Mmmm. That does look good. That's two decent meals in a row now isn't it (not counting the soup of course)? Is it one more for 'house'?
jill said .......see youve straighened out your socks today instead of keeping them in a ball!!
Grilling on the storm sewer grates again eh?
No surprises on that plate today! At least one meal you can stomach!! YAY!
Can Mrs T smuggle you in a bottle of salad cream and some ketchup?
Looks nice to me.
You must not enter it into the Turner Prize installation, I hope you ate it all up!!
Hey TM, if you don't want your food, i'll have it! I've been made redundant twice this year and I'm sick of eating Tesco 9p noodles!!Get well soon!
If I knew where to send it I would be more than happy to let you have my food. Being made redundant twice is really bad luck. I haven't been able to work since February so I know what it's like to be jobless and not earning. I hope you find a new job soon.
"The pregnant woman was told that the cheddar she’d asked for was made from unpasteurised milk and was simply too dangerous for her to be allowed to buy it. Ignoring the fact that it was none of the imbecile’s business, the advice was completely false. Soft cheese such as Brie or Camembert may have a case to answer but not cheddar. Anyway, the woman might have been buying it for a neighbour or perhaps she was playing Russian roulette with a cheeseboard chock-full of killer cheeses. It was nobody else’s business."Unpasteurised cheese in not suitable for pregnant woman or immune suppressed people like you. Even if it is in the form of cheddar. Just imagine if she was allowed to buy it and had a problem how the journalists would peruse the supermarket. They never let facts get in the way of a supposedly good story.

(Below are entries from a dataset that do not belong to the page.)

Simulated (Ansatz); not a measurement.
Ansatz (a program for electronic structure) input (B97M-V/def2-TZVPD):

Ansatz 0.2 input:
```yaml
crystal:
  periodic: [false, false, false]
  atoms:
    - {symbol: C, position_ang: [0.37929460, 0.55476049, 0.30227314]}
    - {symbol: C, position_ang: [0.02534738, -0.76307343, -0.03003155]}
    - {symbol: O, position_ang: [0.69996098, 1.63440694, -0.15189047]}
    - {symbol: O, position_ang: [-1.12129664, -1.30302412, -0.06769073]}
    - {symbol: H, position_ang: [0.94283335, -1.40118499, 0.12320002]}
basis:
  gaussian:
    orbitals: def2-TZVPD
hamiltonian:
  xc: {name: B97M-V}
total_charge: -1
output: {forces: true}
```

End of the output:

I think you miss the point. The cheesemonger could have warned the woman but she was not entitled to refuse the sale. THe cheese could have been for someone else, it may have been used in a recipe and thus the cheese would have been rendered 'safe' or she might just want to take the risk. That's what a free society is about. Once warned, she could make an informed choice but it is not the place of the supermarket to make judgements on other people's behalf. The supermarket stepped over the line and invaded the customer's privacy and personal choice. This sort of behaviour may have been acceptable in the Soviet era but in a so called free liberal democracy it should not be. Freedom is lost by the little freedoms being taken away first.